Internal names, providers, and exact numbers have been abstracted or generalized for confidentiality — the architecture patterns and trade-offs described are accurate.
Context
In a B2B platform with many microservices, every service eventually needs to send notifications — operations alerts to Slack, customer-facing emails, webhook callbacks to third parties. Without a shared service, each microservice ships its own SMTP credentials, Slack tokens, retry logic, rate-limit handling, and recipient resolution. The cost compounds: every service inherits the operational risk of every channel, and channel-specific quirks get reinvented in different ways across the platform.
Notifier was extracted to centralize that. Producers publish a logical notification intent — "alert operator group X about event Y" — and Notifier handles credentials, formatting, retries, deduplication, and the channel-specific quirks.
Architecture
producer service ──► SNS (notification bus) ──► SQS (per-channel queues)
│
▼
Bun Lambda workers
│
┌────────────────────────┼────────────────────────┐
▼ ▼ ▼
Slack Email Webhook
(channel API) (SMTP/SES) (HTTP POST)
Surface
Producers don't pick a channel. They publish a logical intent — "notify Y of X" — and Notifier resolves channel preferences, formatting, and delivery. The same event can fan out to multiple channels based on operator preferences without the producer knowing about it.
Pub/sub topology
Notifications hit a single SNS topic. Channel-specific SQS queues subscribe with filter policies, so only relevant messages reach each channel's workers. Adding a new channel is a queue + worker, not a redeployment of every producer.
Custom Bun Lambda runtime
Workers run on AWS Lambda using a custom Bun runtime instead of the stock Node.js runtime. Bun starts faster on cold paths and runs TypeScript natively without a build step, which compounds across many small workers handling bursty traffic.
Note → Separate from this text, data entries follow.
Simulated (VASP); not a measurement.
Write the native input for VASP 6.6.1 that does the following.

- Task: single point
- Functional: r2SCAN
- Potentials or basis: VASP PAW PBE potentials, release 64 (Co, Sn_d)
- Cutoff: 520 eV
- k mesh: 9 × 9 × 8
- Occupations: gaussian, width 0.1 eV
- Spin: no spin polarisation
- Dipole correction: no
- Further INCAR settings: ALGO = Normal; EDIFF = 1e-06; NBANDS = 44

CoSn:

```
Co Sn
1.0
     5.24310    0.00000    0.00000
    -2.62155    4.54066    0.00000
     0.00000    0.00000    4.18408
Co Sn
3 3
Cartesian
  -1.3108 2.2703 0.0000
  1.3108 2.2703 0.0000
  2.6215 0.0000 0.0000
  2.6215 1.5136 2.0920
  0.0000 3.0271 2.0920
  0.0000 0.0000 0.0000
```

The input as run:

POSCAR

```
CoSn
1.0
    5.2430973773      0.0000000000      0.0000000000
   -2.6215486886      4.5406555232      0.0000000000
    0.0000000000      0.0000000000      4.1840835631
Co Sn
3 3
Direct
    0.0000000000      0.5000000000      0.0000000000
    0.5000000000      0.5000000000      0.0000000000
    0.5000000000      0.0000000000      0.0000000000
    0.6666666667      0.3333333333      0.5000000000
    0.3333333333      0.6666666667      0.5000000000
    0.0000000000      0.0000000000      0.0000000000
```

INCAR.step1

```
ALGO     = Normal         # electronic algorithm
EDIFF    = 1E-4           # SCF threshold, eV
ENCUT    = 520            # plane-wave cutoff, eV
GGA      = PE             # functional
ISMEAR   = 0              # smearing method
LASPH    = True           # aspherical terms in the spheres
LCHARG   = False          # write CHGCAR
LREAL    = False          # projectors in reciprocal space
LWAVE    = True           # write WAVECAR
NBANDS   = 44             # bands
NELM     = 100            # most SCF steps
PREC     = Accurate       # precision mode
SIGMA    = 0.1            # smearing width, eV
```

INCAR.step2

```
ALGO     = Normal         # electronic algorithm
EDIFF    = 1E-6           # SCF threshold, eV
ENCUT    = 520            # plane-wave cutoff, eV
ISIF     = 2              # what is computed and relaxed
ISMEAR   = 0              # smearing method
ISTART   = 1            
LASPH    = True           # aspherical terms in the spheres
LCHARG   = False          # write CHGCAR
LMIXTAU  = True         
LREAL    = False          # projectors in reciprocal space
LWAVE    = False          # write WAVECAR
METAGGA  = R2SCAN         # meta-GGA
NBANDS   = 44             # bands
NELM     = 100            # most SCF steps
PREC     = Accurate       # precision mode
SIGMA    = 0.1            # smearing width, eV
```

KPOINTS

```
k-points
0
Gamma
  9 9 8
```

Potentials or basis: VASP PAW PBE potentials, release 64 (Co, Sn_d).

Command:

The runtime ships as a Lambda custom runtime layer wrapping the Bun binary, exposing the Lambda Runtime API. Workers stay as small TypeScript files; the runtime handles the bootstrap.
Per-channel resilience
Each channel queue has its own retry policy and DLQ, so a Slack outage doesn't back-pressure email delivery. Webhooks have signed payloads and per-target backoff so a flaky consumer doesn't block traffic to healthy ones.
Trade-offs
Custom Lambda runtime instead of stock Node.js. Custom runtimes carry ownership cost — security updates, runtime bugs, opaque error modes. The benefit is faster cold starts (notifications are bursty), zero build pipeline (TypeScript runs as-is), and a smaller per-function package. Across dozens of small workers, the wins add up.
SNS + per-channel SQS instead of one queue. A single queue would be simpler operationally. The benefit of fan-out is per-channel isolation — failure in one channel doesn't slow others, channels can be added/removed independently, and per-channel retry tuning is possible.
Logical intents instead of pre-rendered messages. Producers publishing "notify Y of X" rather than "send THIS Slack message to THAT channel" pushes formatting and recipient resolution into Notifier. The benefit is that channel-specific logic — mentions, threading, escalation policies, opt-outs — lives in one place instead of duplicated across every producer service.
Outcome
- Centralization. Channel credentials, rate limits, and retry behavior live in one service instead of every microservice.
- Channel isolation. A Slack outage stops Slack, not email. A flaky webhook target doesn't stall the platform.
- Speed of adding channels. A new channel becomes a queue + worker, with zero changes to producers.
- TypeScript without ceremony. The Bun runtime removes the build step, so the service stays close to plain TypeScript files — easier to read, faster to change.